Wednesday, April 23, 2008

To have and have not: Aravind Adiga's The White Tiger

The jacket of Aravind Adiga’s debut novel The White Tiger carries a blurb by Pakistani author Mohsin Hamid, and reading the book it struck me that the narrative framework is similar to that of Hamid’s The Reluctant Fundamentalist. That novella took the form of a (possibly imaginary) monologue directed by the narrator, a Pakistani who has returned home from the US, to an American tourist in Lahore. In The White Tiger, the narrator is a man named Balram Halwai, who introduces himself as a Bangalore-based entrepreneur; his epistolary narrative is addressed to no less than the Chinese Premier, Wen Jiabao, who is visiting India to learn about how business is conducted in this large, “shining” democracy. But Balram has other, darker revelations to make about his country, the sort that a visiting dignitary would be shielded from.

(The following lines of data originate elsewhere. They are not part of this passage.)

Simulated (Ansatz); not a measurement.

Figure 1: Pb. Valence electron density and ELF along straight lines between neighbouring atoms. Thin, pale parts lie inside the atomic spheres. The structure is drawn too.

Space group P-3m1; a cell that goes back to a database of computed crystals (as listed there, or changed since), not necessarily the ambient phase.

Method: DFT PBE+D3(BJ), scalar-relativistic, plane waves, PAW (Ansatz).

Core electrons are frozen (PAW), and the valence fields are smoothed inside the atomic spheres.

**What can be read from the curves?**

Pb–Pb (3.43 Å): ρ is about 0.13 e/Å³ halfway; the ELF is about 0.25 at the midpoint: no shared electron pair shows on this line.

A deeper connection between The Reluctant Fundamentalist and The White Tiger is that both books are about men who become restless and discontented as they learn about the huge gap that separates the world they come from and the world they aspire to (in the first book the gap is cultural, in the second it’s one of class), and how they are perceived by the privileged members of that other world. But while Hamid’s protagonist Changez becomes defensive and parochial about his identity, fiercely rejecting the other side, Balram decides to bridge the divide between himself, a lower-class man, and the rich “masters” in front of whom he has so far been grovelling. He is determined “to know, just for a day, just for an hour, just for a minute, what it means not to be a servant”.

With admirable wit and insight, The White Tiger details Balram’s back-story, his journey from a small village on the banks of the Ganga (a dark land suffocated by “the black river”, as he calls it) to the metropolis of Delhi – more particularly Delhi’s glitzy suburb Gurgaon – and his gradual understanding of the difference between India’s haves and have-nots. Working as a driver (and generic domestic help) for “Mr Ashok”, a rich landlord’s son, he marvels at the pace of life in the big city; he hangs about with other drivers and becomes acquainted with their favourite pulp magazine, Murder Weekly; he watches as the rich make deals with corrupt ministers; and he reflects that millions of people in India are no different from birds in a rooster coop, aware of their fate and resigned to it: “A handful of men in this country have trained the remaining 99.9 per cent to exist in perpetual servitude, a servitude so strong that you can put the key of his emancipation in a man’s hands and he will throw it back at you with a curse.”

Balram decides that he will be the one to break out of the coop – he is no mere rooster, after all, but a white tiger, a name once given him by a school inspector to suggest the rarest of animals, a creature of initiative and daring, which comes along only once in a generation. We will discover near the end of the book exactly what his life-altering act of “social entrepreneurship” is.

Recent months have seen the publication of many non-fiction studies of modern India – books like Edward Luce’s In Spite of the Gods and Ramachandra Guha’s India After Gandhi, which, in one way or the other, deal with the many contradictions in this complex country: the contrast between the smooth narratives about economic growth and prosperity that are being sold to the world, and the stark realities of the lives of most Indians. One of the achievements of Adiga’s novel is that it successfully employs fiction – and engrossing, fast-paced, drolly funny fiction at that – to a similar purpose. At its best, The White Tiger is just as insightful as any of the big “India books”. It also provides a worm’s-eye perspective – the perspective of the frustrated little person – that there hasn’t been enough of in Indian writing in English.

This is a very dark novel, something that isn’t immediately obvious because the tone is so chatty and conversational. Almost as if in determined opposition to all the India-rising narratives, it unflinchingly chronicles many of the harsher truths about the country: the perpetually wary relationship between the deprived and the privileged, with the resentment and hunger of one set against the paranoia, guilt and insecurity of the other; the dealings between “masters” and “servants” and the ways in which even relatively liberal people (represented here by the US-returned Ashok, different in many ways from his feudal-thinking father and brother) can be patronizing in their attitudes towards the lower-class. It makes the uncomfortable point that morality is very easily compromised when you want to make your way forward in this jungle. “Kill enough people and they will put up bronze statues to you near Parliament House in Delhi,” observes Balram at one point, “but it isn’t glory that I’m after. All I wanted was the chance to be a man – and for that, one murder is enough.”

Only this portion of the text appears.